High Elswick St Paul is an Ecclesiastical Parish in the county of Northumberland, created in 1846 from Newcastle upon Tyne St John Ecclesiastical Parish.
Alternative names: Elswick
Parish registers begin:
- Parish registers: 1872
- Bishop’s Transcripts: None
Nonconformists include: Methodist New Connexion
- Whickham, Durham
- Newcastle upon Tyne St Andrew
- Newcastle upon Tyne St John
- Gateshead St Mary, Durham
- Benwell St James
The Imperial Gazetteer of England & Wales 1870
ELSWICK, a township in Newcastle-St. John parish, and three chapelries partly also in N. - St. Nicholas parish, Northumberland. The township lies on the river Tyne, and on the Newcastle and Carlisle railway, 1 mile W of Newcastle. Post town, Newcastle-upon-Tyne. Acres, 783; of which 63 are water. Pop. in 1851, 3, 539; in 1861, 14, 345. Houses, 2, 227. The manor belonged to Tynemouth priory; and passed to successively the Jennisons and the Hodgsons. Elswick Hall is a chief residence. Coal and stone are plentiful; and the former was worked as early as the 14th century. Extensive lead-works, the extensive ordnance and engineering works of Sir William Armstrong, and various other manufactories, employ most of the inhabitants. The great increase of population between 1851 and 1861 arose from the operations of Sir William Armstrong’s works, and from facilities for building. The Newcastle work-house is here.-The chapelries are St. Paul, St. Stephen, and St. Philip; and the first was constituted in 1846, the other two in 1868. Pop. of the whole, 22, 275. St. Paul’s is a vicarage, the others p. curacies, in the diocese of Durham. Value of St. Paul, £300; of St. Stephen, £300; of St. Philip, £200. Patrons of St. Paul, Trustees; of St. Stephen, alternately the Crown and the Bishop. St. Paul’s church was built in 1860, at a cost of £4, 500.

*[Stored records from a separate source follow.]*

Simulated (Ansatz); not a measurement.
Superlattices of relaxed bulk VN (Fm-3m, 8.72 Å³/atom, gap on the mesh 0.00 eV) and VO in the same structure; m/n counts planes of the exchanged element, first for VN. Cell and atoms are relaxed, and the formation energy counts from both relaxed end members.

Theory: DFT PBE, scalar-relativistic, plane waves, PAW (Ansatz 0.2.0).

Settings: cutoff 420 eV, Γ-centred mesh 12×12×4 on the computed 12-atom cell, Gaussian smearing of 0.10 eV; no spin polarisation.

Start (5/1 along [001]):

Source: The Imperial Gazetteer of England & Wales [Wilson, John M]. A. Fullarton & Co. N. d. c. [1870-72].
A Topographical Dictionary of England 1848
ELSWICK, a township, in the parish of St. John The Baptist, Newcastle, union of Newcastle, W. division of Castle ward, S. division of Northumberland; containing 1789 inhabitants. This township, which includes the hamlet of Low Elswick, and comprises 938 acres, is within the borough of Newcastle, adjoining the town on the west, and containing many good streets and villas, and some very extensive manufacturing establishments. The rural part rises beautifully from the northern bank of the river Tyne, towards Benwell, and consists chiefly of arable land, rich and fertile. Large collieries are in operation in the neighbourhood; and in a place called the Quarry field, abundance of good stone is obtained for building. On the Tyne is an establishment for the manufacture of whitelead, red-lead, litharge, sheet and pipe lead, and patent shot, the tower for which last, erected in 1796, is 175 feet high: these works were commenced in 1778, and are of greater magnitude than any others in the kingdom. Messrs. Lister and Sons established a crucible factory in 1831; and there are copperas-works, on a very large scale. Elswick House is a noble mansion, commanding beautiful views of the vale of the Tyne, Axwell Park, Gibside, Ravensworth Castle, and the whole range of the Gateshead hills. A church district named St. Paul’s, High Elswick, was endowed in 1846 by the Ecclesiastical Commissioners: the living is in the gift of the Crown and the Bishop of Durham, alternately.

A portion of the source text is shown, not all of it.